A Message to Freshers
One day it will be you.
by Declan McGuigan
Well, for a handful of our Aberdeen academics, it’s finally over! After years of studying and/or intense drinking, you’ve escaped from your granite grave with a 2:1 in economics, regardless of your original ambition to study law. Your universally average degree will no doubt propel you towards success in a career unlike any you’ve ever wanted. But before the reality of the real world festers in, let us reflect on what friends and family are speculating are, and forever will be, ‘the best years of your life.’ For some of you, the adventure it just beginning.
After being rejected from Glasgow, you went off to Aberdeen to start your new life as an independent young adult with intense financial dependency on your parents throughout. They say you can’t put a price on happiness, so let’s hope you enjoyed yourself. It sure would be a shame if you plunged into extreme financial debt just to be sad for ages… and what an expenditure it must have been! 2017 graduates will have spent most of their academic life in a pre-oil crash Aberdeen. During this time, the average living costs in Aberdeen amounted to fifty hours a week at a bar, all of your SAAS loan, a maxed out overdraft and a lung. Ironically, three years of London-esk housing prices followed by the oil crash means that 2017 Petroleum Engineer graduates now have the same financial debt and less job opportunities than a graduate who leaves Aberdeen with a 3:2 in Visual Culture. Thankfully those of you just starting out will enjoy slightly low rents, offset by the fall of the pound and a potential rise in crime.
Albeit expensive, at least Aberdeen threw you deep into a new world of culture. Though grey in colour, Aberdream’s vibrant nightlife caters to even the most cultivated individuals. With five strip clubs, three casinos and an illegal brothel by the harbour (And even that’s feeling the post-oil pinch), it was hard not to fall in love with Aberdeen’s charming personality, which is fully embodied by the cities mascot ‘Ketamine Kyle.’ And of course, if you’re not into the glamorous lifestyle of strippers and black jack, Aberdeen also has an art gallery (now closed) and a beach, which is painfully cold eleven and a half months of the year.

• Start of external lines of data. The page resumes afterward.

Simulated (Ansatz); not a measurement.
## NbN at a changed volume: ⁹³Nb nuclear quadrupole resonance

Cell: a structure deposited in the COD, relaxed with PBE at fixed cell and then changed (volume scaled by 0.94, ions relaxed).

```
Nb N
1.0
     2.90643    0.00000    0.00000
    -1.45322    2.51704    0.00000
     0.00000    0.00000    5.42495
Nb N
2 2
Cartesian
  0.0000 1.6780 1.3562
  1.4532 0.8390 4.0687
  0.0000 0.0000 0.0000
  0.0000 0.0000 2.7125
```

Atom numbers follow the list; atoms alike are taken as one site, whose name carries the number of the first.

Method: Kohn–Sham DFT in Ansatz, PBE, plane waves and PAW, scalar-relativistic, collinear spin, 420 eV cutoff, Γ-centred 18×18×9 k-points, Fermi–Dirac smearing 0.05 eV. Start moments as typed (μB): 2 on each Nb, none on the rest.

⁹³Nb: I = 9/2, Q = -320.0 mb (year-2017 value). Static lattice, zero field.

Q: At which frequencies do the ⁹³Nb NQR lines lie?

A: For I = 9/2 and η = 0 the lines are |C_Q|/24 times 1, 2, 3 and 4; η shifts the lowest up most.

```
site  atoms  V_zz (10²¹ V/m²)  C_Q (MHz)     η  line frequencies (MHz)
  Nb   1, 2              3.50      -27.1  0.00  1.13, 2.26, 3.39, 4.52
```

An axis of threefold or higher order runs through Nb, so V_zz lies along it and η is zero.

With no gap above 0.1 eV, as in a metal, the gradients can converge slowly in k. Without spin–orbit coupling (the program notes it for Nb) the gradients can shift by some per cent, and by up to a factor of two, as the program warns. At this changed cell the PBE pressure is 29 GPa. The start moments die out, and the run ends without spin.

The budding nature enthusiasts will be happy to know that Aberdeen is home to some impressive wildlife. We have two main animal groups in our fair city; seagulls which are larger than children, and seagulls which are larger than the seagulls which are larger than children. Luckily, these enormous birds are of no threat to you, providing that you never move. Any attempt to travel alone on foot will result in a colony of seagulls aggressively mugging you in gangster-like fashion, resulting in seizure of all your possessions, visual impairment, and extreme blood loss and in severe cases, death. Don’t let this put you off a pleasant night-time stroll through one of our lovely parks however! The many delinquents and sex offenders on the ground will no doubt protect you from the numerous rogue giants in the sky.
The resources at the university are, of course, second to none. Our students are treated to a state of the art gym which regularly holds upwards of two-hundred earnest athletes, despite its maximum capacity of eighty. There are also hundreds of societies, activities and clubs to pander to all manner of hobbies and interests, however, hopefully you just joined rugby club, as they tend to get the bulk of the university funding. On a brighter note, genuinely excellent counselling is available for all students for free. Sadly the student-to-counselor ratio is about three-thousand-to-one, so you’re going to have to be pretty messed up to skip the queue. Of course I’m not saying that you should burn down a building, I’m just saying that if you did burn down a building, you are definitely going to be able to talk about your problems within the week. The waiting list for doctors is even more absurd. Even if you phone up with a cold, by the time you see your doctor you are going to need 30mg of citalopram and beta-blockers just to deal with the depression of being ill for so long.
For those who need to get shit done, the hub is the place to be. Two lines occupy the bulk of the ground floor; one queue to the right filled with terrified undergraduates who have suddenly realised they’ve ruined their life by picking the wrong degree, and the second much larger line to the left, swamped with ravenous teens itching to get their daily subway fix. In recently, the hub installed two lager taps in a pathetic attempt to resemble a student union. On the plus side, a pint of lager goes down nicely with a six inch meatball marinara and a C7 appeal form.
Aberdeen’s most remarkable resource is unquestionably the Sir Duncan Rice library. Seven floors of the finest academic literature, millions of online essays, and an abundance of undergraduates giggling at memes. The library is equipped with numerous silent study rooms for the emotionally fragile, and group study areas if you feel like hanging out with your friends without getting drunk. With comfy chairs, free internet access, a café on the ground floor and hundreds of ‘study’ areas, the sad truth is that Sir Duncan Rice is not the glorious intellectual hub it was designed to be, but rather the largest communal skiving area of all time. Money well spent.
Written from the perspective of a man struggling to pass second year film, a genuine congratulations is in order to everyone who graduated this year. As we all discovered a little too late, Aberdeen is not the easiest city to exist in for four years. Hopefully the next chapter will take you to better places, filled with more opportunities, challenges and successes. All the best to each and every one of you. And remember, if you find yourself struggling to get a job with that delightful degree of yours, my pub is always looking for part time bar staff.